CMPSCI 501: Theory of Computation

David Mix Barrington

Spring, 2016

Homework Assignment #2

Posted Tuesday 2 February 2016

Due on paper in class, Tuesday 16 February 2016 (Monday Schedule)

There are thirteen questions for 100 total points plus 20 extra credit. All but four are from the textbook, Introduction to the Theory of Computation by Michael Sipser (third edition, but the second edition numbers are the same for all but one last problem). Some problems are adapted as indicated. The number in parentheses following each problem is its individual point value.

Students are responsible for understanding and following the academic honesty policies indicated on this page.

• Problem B-1 (10): Recall that the index of a language, as defined in Problem 1.52, is the number of Myhill-Nerode classes it has, or equivalently the number of states in its minimal DFA. Give an example of a language X whose index is different from that of its reversal language X^R.

• Problem B-2 (15+10): Let Σ = {a, b}. Let Y be the set of strings over Σ that contain all four possible substrings. That is, Y is the intersection of the four languages Σ^*aaΣ^*, Σ^*abΣ^*, Σ^*baΣ^*, and Σ^*bbΣ^*.
  • (a, 5) Prove by any method that Y is a regular language.

  • (b, 10) Give an explicit DFA whose language is Y.

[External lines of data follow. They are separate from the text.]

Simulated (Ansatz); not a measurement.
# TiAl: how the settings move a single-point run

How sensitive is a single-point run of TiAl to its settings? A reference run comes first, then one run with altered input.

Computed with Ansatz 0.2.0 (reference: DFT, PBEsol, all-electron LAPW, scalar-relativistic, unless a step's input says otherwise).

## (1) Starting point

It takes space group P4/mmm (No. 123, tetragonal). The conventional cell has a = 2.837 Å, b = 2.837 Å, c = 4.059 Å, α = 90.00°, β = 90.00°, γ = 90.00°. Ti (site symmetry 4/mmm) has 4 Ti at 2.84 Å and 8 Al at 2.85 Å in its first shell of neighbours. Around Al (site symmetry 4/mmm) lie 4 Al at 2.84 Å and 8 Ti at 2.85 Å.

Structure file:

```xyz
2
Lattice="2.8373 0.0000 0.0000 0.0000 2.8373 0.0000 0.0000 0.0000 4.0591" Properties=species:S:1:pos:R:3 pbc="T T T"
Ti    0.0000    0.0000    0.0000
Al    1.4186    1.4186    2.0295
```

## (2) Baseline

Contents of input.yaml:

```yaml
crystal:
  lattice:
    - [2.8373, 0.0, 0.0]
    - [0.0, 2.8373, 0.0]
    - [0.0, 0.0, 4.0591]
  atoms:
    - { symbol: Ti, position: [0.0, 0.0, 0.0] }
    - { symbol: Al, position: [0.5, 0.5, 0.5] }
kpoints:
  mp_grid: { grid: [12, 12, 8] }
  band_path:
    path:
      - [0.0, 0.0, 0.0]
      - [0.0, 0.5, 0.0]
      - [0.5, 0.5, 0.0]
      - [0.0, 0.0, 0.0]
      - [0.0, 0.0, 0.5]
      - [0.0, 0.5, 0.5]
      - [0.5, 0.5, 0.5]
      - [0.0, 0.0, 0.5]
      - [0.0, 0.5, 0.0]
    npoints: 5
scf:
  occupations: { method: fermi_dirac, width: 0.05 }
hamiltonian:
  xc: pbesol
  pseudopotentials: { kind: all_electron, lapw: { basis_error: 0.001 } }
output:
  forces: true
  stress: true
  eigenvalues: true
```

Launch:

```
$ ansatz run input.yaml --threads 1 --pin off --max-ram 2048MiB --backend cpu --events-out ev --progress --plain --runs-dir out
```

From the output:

  • (c, 10XC) Determine the exact index of Y, following the definition in Problem 1.52.

• Problem 1.38 (10).

• Problem 1.53 (5).

• Problem 1.62 (10).

• Exercise 2.1 (5)

• Exercise 2.2 (10)

• Exercise 2.9 (5)

• Exercise 2.10 (5)

• Exercise 2.15 (5)

• Problem 2.20 (10)

• Problem 2.24 (10 XC)

• Problem 2.47 (10). (This is not in the second edition so I will repeat the question here.) Let Σ = {0. 1} and let B be the collection of strings that contain at least one 1 in their second half. In other words, B = {uv: u ∈ Σ^*, v ∈ Σ^*1Σ^*, and |u| ≥ |v|}. (Recall that "|u|" is the length of the string u.)
  • (a) Give a PDA that recognizes B.

  • (b) Give a CFG thta generates B.

Last modified 2 February 2016